Growth was projected to recover as credit conditions improved and the effects of lower interest rates
and weaker sterling worked through. The projected slowdown was somewhat deeper and more
prolonged than in the November
Inflation Report.
mpc: 28 For CPI inflation, the Committee's central projection was for higher energy, food and import
prices to push inflation up sharply in the near term. Inflation was then projected to ease back to a little
above the 2% target in the medium term, as the rise in energy prices dropped out of the twelve-month
rate and capacity pressures moderated. The profile was higher than in the November
Inflation Report,
particularly in the near term.
mpc: 29 As usual, there were substantial uncertainties around these projections. The key risks were: on
the downside, the potential for a greater tightening in credit conditions, and the associated impact on
demand, at home and abroad; and, on the upside, the possibility that the short-term rise in inflation
would lead to a more persistent rise in medium-term inflation expectations. Overall, the risks around
the central projection to growth lay to the downside, while those to inflation were balanced. But there
was a range of views among the Committee on both the central projection and the balance of risks.
mpc:
The immediate policy decision
mpc: 30 The Committee discussed the immediate policy decision in the context of the key risks identified
in the February
Inflation Report.
mpc: 31 The prospects for output growth abroad had deteriorated and the disruption to global financial
markets had continued. That posed a downside risk to inflation in the medium term. Growth seemed
likely to slow in the United States, the euro area and Japan. There was no sign of slowing yet in
commodity-producing countries and the emerging Asian economies, which continued to grow
strongly. The Committee thought it most likely that UK-weighted global growth would slow
gradually, with the risks judged to be to the downside.
mpc: 32 The turmoil in financial markets had spread to some markets that had been relatively unaffected
previously. International equity prices had been volatile and had fallen sharply during the month,
including those for emerging market economies. Although spreads over expected policy rates had
narrowed in inter-bank money markets in December and early January, they had started to move up
again towards the end of the month. In the face of continuing uncertainty about the scale and
distribution of write-downs by banks relating to sub-prime mortgage assets, and the further
complications arising from ratings downgrades for some of the major non-bank financial guarantors, it
seemed likely that conditions in credit markets would remain difficult for some time to come.

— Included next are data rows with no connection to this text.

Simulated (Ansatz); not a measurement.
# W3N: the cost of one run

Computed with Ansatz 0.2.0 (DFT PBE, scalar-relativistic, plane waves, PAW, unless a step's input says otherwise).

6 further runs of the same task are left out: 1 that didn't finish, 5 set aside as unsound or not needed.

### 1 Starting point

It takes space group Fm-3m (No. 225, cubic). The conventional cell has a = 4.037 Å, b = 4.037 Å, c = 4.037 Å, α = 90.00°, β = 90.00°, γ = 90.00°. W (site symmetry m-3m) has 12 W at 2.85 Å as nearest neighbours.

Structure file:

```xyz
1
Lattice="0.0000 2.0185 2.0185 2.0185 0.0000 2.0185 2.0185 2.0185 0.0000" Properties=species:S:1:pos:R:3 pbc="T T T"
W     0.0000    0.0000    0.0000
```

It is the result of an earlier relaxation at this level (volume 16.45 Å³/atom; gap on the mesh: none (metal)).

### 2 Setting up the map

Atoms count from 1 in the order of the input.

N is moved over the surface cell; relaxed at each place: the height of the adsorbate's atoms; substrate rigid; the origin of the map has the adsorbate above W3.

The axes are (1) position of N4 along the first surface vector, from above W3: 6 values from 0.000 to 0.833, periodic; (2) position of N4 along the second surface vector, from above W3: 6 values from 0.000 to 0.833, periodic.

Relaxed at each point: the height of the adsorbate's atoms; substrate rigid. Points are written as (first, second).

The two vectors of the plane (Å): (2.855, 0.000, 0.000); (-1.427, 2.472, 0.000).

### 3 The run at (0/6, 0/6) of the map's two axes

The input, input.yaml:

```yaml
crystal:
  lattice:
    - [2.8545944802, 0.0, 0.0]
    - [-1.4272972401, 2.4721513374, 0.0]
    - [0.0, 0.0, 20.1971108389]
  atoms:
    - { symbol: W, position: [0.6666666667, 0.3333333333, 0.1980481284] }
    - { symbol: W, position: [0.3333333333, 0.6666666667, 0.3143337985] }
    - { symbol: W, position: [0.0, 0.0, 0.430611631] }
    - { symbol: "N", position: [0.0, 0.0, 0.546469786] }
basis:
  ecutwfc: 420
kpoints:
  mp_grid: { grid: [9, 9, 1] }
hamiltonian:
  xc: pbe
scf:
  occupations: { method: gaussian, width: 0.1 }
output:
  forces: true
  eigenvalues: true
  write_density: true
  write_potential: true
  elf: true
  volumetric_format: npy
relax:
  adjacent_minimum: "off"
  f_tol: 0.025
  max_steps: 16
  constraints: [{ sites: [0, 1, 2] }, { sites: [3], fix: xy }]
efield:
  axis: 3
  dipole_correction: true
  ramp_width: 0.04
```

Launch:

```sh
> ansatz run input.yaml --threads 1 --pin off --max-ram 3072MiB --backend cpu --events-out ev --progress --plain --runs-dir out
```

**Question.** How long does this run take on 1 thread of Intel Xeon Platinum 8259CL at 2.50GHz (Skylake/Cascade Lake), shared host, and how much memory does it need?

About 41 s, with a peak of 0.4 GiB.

mpc: 33 In the United Kingdom, activity data during the previous six months had been broadly consistent
with the modest slowdown in growth envisaged in the central projection of the August 2007
Inflation
Report. Credit conditions for households and businesses had been tightening and consumption growth
appeared to have softened. Although the substantial fall in the sterling exchange rate was likely to
boost net exports, promoting a rebalancing of total demand, output growth had moderated to around its
post-war average rate and measures of consumer confidence and business surveys suggested that
further slowing was in prospect, as projected in the February
Report.
mpc: 34 CPI inflation, at 2.2% in January, was close to the 2% target. But the Committee expected that
higher energy and food prices would raise inflation, possibly quite sharply, in the coming months.
Producer input and output prices were already rising rapidly and the decline in the sterling ERI would
boost import costs further. The impact of these short-term pressures on CPI inflation was likely to
fade later in 2008, so that inflation was likely to fall back towards the target. But measures of inflation
expectations had not fallen in line with actual CPI inflation following its peak during 2007. There was
a risk that above-target CPI inflation in the near term would affect inflation expectations, and hence
have some tendency to persist in the medium term.
mpc: 35 Given this outlook for inflation, the Committee noted that some slowing of demand growth, by
reducing the pressure on capacity, was likely to be necessary to return inflation to target in the medium
term. The Committee needed to balance the risk that a sharp slowing in activity would pull inflation
below the target in the medium term against the risk that elevated inflation expectations would keep
inflation above target. Changes in Bank Rate could not be expected to smooth out all short-term
fluctuations in output growth.
mpc: 36 For a majority of Committee members, balancing these key risks required an immediate
reduction in Bank Rate of 25 basis points. Interest rates were probably still bearing down on demand,
partly because higher market spreads meant that the level of Bank Rate consistent with any given
monetary stance was lower than it had been before spreads had widened. The February
Inflation
Report, and its accompanying projections, would set out in detail the upside and downside risks to the
outlook for inflation. The central projection suggested that there was most likely to be some spare
capacity in the economy, even if interest rates followed the path implied by market yields. That would
therefore help to ensure that inflation returned to the 2% target in the medium term.
mpc: 37 For one member, more weight should be placed on the risk of a very sharp slowdown in UK
growth. There were similarities between the recent data and outlook for the United Kingdom and
those for the United States several months previously, especially in the labour market. Subdued pay
pressures and increasing spare capacity in firms would mean that the prospective short-term rise in
inflation should not carry through to the medium term. For this member, a larger, precautionary
reduction in Bank Rate was warranted, bringing forward cuts already built into the yield curve.
mpc: 38
The Governor invited the Committee to vote on the proposition that Bank Rate should be
reduced by 25 basis points to 5.25%. Eight members of the Committee (the Governor, Rachel Lomax,
John Gieve, Kate Barker, Charles Bean, Tim Besley, Andrew Sentance and Paul Tucker) voted in
favour of the proposition. David Blanchflower voted against, preferring a reduction in Bank Rate of
50 basis points.
39
The following members of the Committee were present:
Mervyn King, Governor Rachel Lomax, Deputy Governor responsible for monetary policy John Gieve, Deputy Governor responsible for financial stability Kate Barker Charles Bean Tim Besley David Blanchflower Andrew Sentance Paul Tucker Dave Ramsden was present as the Treasury representative.